I was looking to see the mountain eagle of our fatherland, a great man; great not only in the political sense, but physically: a tall, big man; for in my youthful enthusiasm I imagined him a giant, a man of martial bearing. I saw a most ordinary looking person, rather shorter than myself - and I am only of medium stature - a man absolutely indistinguishable in any respect whatsoever from the ordinary run of mortals.
(3) Maxim Gorky first met Vladimir Lenin at the Fifth Congress of the Social Democratic Labour Party in 1907.
When we were introduced, he shook me heartily by the hand, and scrutinizing me with his keen eyes and speaking in the tone of an old acquaintance, he said jocularly: "So glad you've come, believe you're fond of a scrap? There's going to be a fine old scuffle here."

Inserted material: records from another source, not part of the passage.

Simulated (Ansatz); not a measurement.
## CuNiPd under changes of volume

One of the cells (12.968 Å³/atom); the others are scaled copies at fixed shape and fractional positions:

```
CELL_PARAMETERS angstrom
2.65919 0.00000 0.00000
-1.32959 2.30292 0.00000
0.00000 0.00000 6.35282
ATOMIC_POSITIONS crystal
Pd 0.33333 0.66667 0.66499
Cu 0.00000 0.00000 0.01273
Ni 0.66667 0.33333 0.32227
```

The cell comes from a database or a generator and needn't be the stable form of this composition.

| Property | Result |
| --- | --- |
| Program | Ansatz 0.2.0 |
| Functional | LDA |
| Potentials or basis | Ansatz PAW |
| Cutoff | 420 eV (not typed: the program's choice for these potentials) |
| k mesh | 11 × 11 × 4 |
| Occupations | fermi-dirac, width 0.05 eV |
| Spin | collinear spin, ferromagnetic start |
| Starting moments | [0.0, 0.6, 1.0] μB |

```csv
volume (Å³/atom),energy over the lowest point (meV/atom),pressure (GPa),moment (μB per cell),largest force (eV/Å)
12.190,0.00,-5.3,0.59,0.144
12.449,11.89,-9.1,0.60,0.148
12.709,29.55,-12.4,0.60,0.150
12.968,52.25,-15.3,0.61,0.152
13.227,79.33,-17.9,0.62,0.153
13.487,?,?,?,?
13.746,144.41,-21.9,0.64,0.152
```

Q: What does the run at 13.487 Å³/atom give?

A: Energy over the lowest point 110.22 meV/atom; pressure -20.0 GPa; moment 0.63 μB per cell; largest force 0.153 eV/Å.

I did not expect Lenin to be like that. Something was lacking in him. He rolled his r's gutturally, and had a jaunty way of standing with his hands somehow poked up under his armpits. He was somehow too ordinary, did not give the impression of being a leader.
(4) Maxim Gorky letter to Vladimir Lenin in 1909.
I hold you in great esteem, moreover, I like you as a person. But you know, you are very naive in your relationship with people, and your judgment of them is poor. It seems to me, at times, that everybody is for you nothing more than a flute, that you can play on it one time or another as long as it is pleasing you.
You value the individual by the criterion of whether he is useful to you in realizing your aims, views and tasks.
That kind of measure will by necessity create around you some kind of void. This in itself is perhaps not very important, for you are a strong individual. The main thing is that this attitude will unavoidably lead you in the making of mistakes.
(5) Charles Rappaport, a French socialist, knew Vladimir Lenin before the First World War.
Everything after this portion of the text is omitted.